[Physics] Diffusion Current Calculation Following Ambipolar Transport Equation Solution


In calculating the diffusion current density in a semiconductor in a case where the minority carrier concentration is found via the ambipolar transport equation, is the minority carrier diffusion coefficient used for finding both the electron diffusion current density and the hole diffusion current density?

That is, say, for a p-type semiconductor where the excess minority carrier concentration $\delta_n$ is the solution to the ambipolar transport equation:

$$D' \frac{d^2(\delta_n)}{dx^2}+ \mu'E \frac{d(\delta_n)}{dx}+g-\frac{\delta_n}{\tau_n}=\frac{d(\delta_n)}{dt}$$

where the ambipolar diffusion coefficient and ambipolar mobility $D'$ and $\mu'$
are equal to the minority carrier diffusion coefficient and mobility, $D_n$ and $\mu_n$, respectively.

If one were then to compute the diffusion current densities of electrons and holes, would they both be found using the ambipolar diffusion coefficient $D'=D_{n}$?

$$J_{n|diff}=eD'\frac{d (\delta n) }{dx}$$
$$J_{p|diff}=-eD'\frac{d (\delta p) }{dx}$$

This doesn't make intuitive (or intellectual) sense to me but it corresponds to the answer in the back of the book. (Semiconductor Physics and Devices 4th Edition problem 6.19)

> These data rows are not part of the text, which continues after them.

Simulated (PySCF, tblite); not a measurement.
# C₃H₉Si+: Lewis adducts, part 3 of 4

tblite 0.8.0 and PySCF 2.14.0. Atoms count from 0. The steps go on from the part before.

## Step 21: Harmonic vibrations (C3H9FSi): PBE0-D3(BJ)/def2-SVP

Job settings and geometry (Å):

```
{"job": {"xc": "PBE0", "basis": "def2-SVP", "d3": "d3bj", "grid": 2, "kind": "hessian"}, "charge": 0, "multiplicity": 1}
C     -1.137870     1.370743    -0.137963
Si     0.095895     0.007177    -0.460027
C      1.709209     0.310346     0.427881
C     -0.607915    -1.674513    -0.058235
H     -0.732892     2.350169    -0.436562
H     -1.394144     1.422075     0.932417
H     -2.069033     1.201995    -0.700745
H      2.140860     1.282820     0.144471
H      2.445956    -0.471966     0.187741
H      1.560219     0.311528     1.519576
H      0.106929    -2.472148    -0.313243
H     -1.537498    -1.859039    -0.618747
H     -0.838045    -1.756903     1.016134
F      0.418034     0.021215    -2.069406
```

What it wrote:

What would make sense to me is the electron and hole diffusion current densities being found with their respective diffusion coefficients:

$$J_{n|diff}=eD_n\frac{d (\delta n) }{dx}$$
$$J_{p|diff}=-eD_p\frac{d (\delta p) }{dx}$$

where $\frac{d (\delta n) }{dx}=\frac{d (\delta p) }{dx}$

but maybe there's something going on when excess carriers are involved that I'm not keen on. Is this the case?

Am I right or is the book? If the book is right, why?

Best Answer

The answer to this paradox is, as far as I can see, the following. The so called ambipolar transport equation is derived in Neaman's book by assuming (as an approximation) strict charge neutrality so that the local excess carrier densities for electrons and holes become exactly equal. Let us consider the relevant case of a p-type semiconductor with low electron injection (minority carriers). If you have a local excess electron density the assumption means that you have exactly the same excess hole density in order to keep neutrality. As the ambipolar diffusion is dominated by the excess electron density giving the diffusion coefficient for electrons in this approximation you get exactly the same spatial and temporal behavior of the excess hole concentration. You cannot use the diffusion current density equation for holes anymore because it contradicts the strict neutrality assumption. In reality you have only quasi-neutrality, the spatial shape of excess carrier densities is not exactly the same so that a space charge is created leading to internal fields so that the hole (and electron) current has also a drift component in addition to the diffusion component.